Opened 17 months ago

Closed 17 months ago

Last modified 17 months ago

#34728 closed Bug (duplicate)

OR operator on queryset does not work as expected

Reported by: Kbleser Owned by: nobody
Component: Database layer (models, ORM) Version: 4.2
Severity: Normal Keywords: queryset OR
Cc: rene@…, Kbleser, Simon Charette Triage Stage: Unreviewed
Has patch: no Needs documentation: no
Needs tests: no Patch needs improvement: no
Easy pickings: no UI/UX: no

Description

I try to combine two querysets using the | operator. Even though one of the querysets isn't empty, the resulting queryset is empty.

Example:
similar_recipes = at_least_four_shared_ingredients | same_tag_and_at_least_two_shared_ingredients

same_tag_and_at_least_two_shared_ingredients contains entries but similar_recipes doesn't.

You can reproduce the problem here: https://github.com/Inglorious-Inge/Kochbuch2/tree/queryset_problem
The test in recipes/tests/test_models.py is failing.
The code under test is in recipes/models.py line 30-45.

Change History (15)

comment:1 by René Fleschenberg, 17 months ago

As you can see on the main branch of the repository linked above by the reporter, the query works as expected if it is rewritten to use Q objects:

        return Recipe.objects.annotate(
            shared_ingredients=Count("ingredients")
        ).filter(has_shared_ingredients).filter(
            Q(same_tag, shared_ingredients__gte=2)
            | Q(shared_ingredients__gte=4)
        ).exclude(id=self.id)

Thanks to CodenameTim on the Django Discord for helping to debug this!

comment:2 by Kbleser, 17 months ago

Cc: Kbleser added

comment:3 by Natalia Bidart, 17 months ago

Resolution: invalid
Status: newclosed

Following the latest comment and after confirming the test from the repo is no longer failing, I'll mark this bug as invalid since it was really a support request.

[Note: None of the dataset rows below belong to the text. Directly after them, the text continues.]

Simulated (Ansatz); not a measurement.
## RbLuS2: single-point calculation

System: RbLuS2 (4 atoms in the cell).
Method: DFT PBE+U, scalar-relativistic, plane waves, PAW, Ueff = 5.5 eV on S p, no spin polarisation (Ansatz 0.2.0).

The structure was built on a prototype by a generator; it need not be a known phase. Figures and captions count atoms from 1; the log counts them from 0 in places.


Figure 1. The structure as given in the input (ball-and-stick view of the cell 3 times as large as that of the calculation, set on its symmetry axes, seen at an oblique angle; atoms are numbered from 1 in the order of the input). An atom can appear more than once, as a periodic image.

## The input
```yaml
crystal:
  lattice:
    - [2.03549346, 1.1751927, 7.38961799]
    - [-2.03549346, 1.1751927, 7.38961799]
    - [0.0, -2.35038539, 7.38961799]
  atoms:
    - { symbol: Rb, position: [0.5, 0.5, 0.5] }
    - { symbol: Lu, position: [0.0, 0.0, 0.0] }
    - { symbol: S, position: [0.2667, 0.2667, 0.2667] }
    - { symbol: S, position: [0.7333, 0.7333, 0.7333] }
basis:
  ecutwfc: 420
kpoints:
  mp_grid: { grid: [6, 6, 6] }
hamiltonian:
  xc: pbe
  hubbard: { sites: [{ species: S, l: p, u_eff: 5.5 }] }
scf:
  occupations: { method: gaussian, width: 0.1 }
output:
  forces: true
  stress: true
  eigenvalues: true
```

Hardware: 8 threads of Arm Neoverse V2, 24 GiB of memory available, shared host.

comment:4 by René Fleschenberg, 17 months ago

Resolution: invalid
Status: closednew

Natalia, I disagree. It is not a support request (the reporters problem was solved by using a different API), but a possible bug in the ORM. Combining two querysets with | where at least one of them is non-empty should not result in an empty queryset, IMO. If it can (when?), we should probably document this.

It also seems to me that the behaviour does not match the note in the docs about equivalency with Q objects?

If we can't agree here on whether this is a bug or not, should we start an ML discussion?

BTW, on Discord, there has been another report about qs1 | qs2 and qs2 | qs1 not being equivalent, which they should be according to the docs. This is probably outside of the scope of this ticket, but I thought it's worth mentioning here (maybe we can fix both issues in one go).

in reply to:  4 ; comment:5 by Mariusz Felisiak, 17 months ago

Replying to René Fleschenberg:

BTW, on Discord, there has been another report about qs1 | qs2 and qs2 | qs1 not being equivalent, which they should be according to the docs. This is probably outside of the scope of this ticket, but I thought it's worth mentioning here (maybe we can fix both issues in one go).

Queries may not be the same according to docs, check out #33319:

"| is not a commutative operation, as different (though equivalent) queries may be generated."

in reply to:  5 comment:6 by René Fleschenberg, 17 months ago

Replying to Mariusz Felisiak:

Replying to René Fleschenberg:

BTW, on Discord, there has been another report about qs1 | qs2 and qs2 | qs1 not being equivalent, which they should be according to the docs. This is probably outside of the scope of this ticket, but I thought it's worth mentioning here (maybe we can fix both issues in one go).

Queries may not be the same according to docs, check out #33319:

"| is not a commutative operation, as different (though equivalent) queries may be generated."

I understand "equivalent" as "they will return the same set of results". Is that not what the docs mean here?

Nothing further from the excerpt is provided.